Ambassador to the United Nations--Carsten Staur
Denmark maintains an embassy
at 3200 Whitehaven Street NW, Washington, DC 20008-3683 (tel. 202-234-4300). Danish consulates general are located in
Chicago and New York.
Political life in Denmark is orderly and democratic. Political changes occur gradually through a process of consensus,
and political methods and attitudes are generally moderate. Growing numbers of immigrants and refugees throughout the
1990s, and less than successful integration policies, however, have in recent years led to growing support for populist
anti-immigrant sentiments in addition to several revisions of already tight immigration laws, with the latest revision
taking effect August 10, 2009.
The Social Democratic Party, historically identified with a well-organized labor movement but today appealing more
broadly to the middle class, held power either alone or in coalition for most of the postwar period except from 1982 to
1993. From February 1993 to November 2001, Social Democratic Party chairman Poul Nyrup Rasmussen led a series of
different minority coalition governments, which all included the centrist Social Liberal Party. However, with
immigration high on the November 2001 election campaign agenda, the Danish People's Party doubled its number of
parliamentary seats; this was a key factor in bringing into power a new minority right-of-center coalition government
led by Liberal Party chief Anders Fogh Rasmussen (no relation to Nyrup Rasmussen).

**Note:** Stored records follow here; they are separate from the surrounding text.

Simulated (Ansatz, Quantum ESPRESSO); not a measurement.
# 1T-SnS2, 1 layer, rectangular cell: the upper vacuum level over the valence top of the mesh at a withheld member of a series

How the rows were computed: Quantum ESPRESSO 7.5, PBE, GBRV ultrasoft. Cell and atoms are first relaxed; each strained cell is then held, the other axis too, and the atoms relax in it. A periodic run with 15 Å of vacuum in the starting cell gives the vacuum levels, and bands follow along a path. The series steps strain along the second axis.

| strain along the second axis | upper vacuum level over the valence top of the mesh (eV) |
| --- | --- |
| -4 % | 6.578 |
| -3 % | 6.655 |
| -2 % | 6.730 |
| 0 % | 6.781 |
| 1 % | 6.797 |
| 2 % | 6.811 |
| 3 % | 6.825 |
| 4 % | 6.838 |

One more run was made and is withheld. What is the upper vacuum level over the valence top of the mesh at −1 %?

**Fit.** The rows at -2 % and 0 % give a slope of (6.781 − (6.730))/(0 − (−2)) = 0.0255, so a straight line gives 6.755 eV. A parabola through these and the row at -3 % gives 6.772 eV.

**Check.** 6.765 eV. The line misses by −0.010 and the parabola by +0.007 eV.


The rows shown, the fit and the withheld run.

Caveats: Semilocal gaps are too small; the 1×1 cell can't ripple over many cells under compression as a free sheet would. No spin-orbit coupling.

Parliamentary elections held November 13, 2007 returned the coalition to government for another term of up to four
years. In April 2009, after Anders Fogh Rasmussen was elected Secretary General of NATO, he was succeeded as Prime
Minister by Lars Loekke Rasmussen. The coalition consists of the Liberal Party ("Venstre") and the Konservative Party,
holding 65 of the 179 seats in the Folketing, and has the parliamentary support of the Danish People's Party, holding
another 25 seats. The opposition Social Democrats hold 45 seats, and the Social Liberals hold 9 seats. Addressing the
costs and benefits of the Denmark's comprehensive social welfare system, restraining taxes, and immigration are among
the key issues on the current domestic political agenda.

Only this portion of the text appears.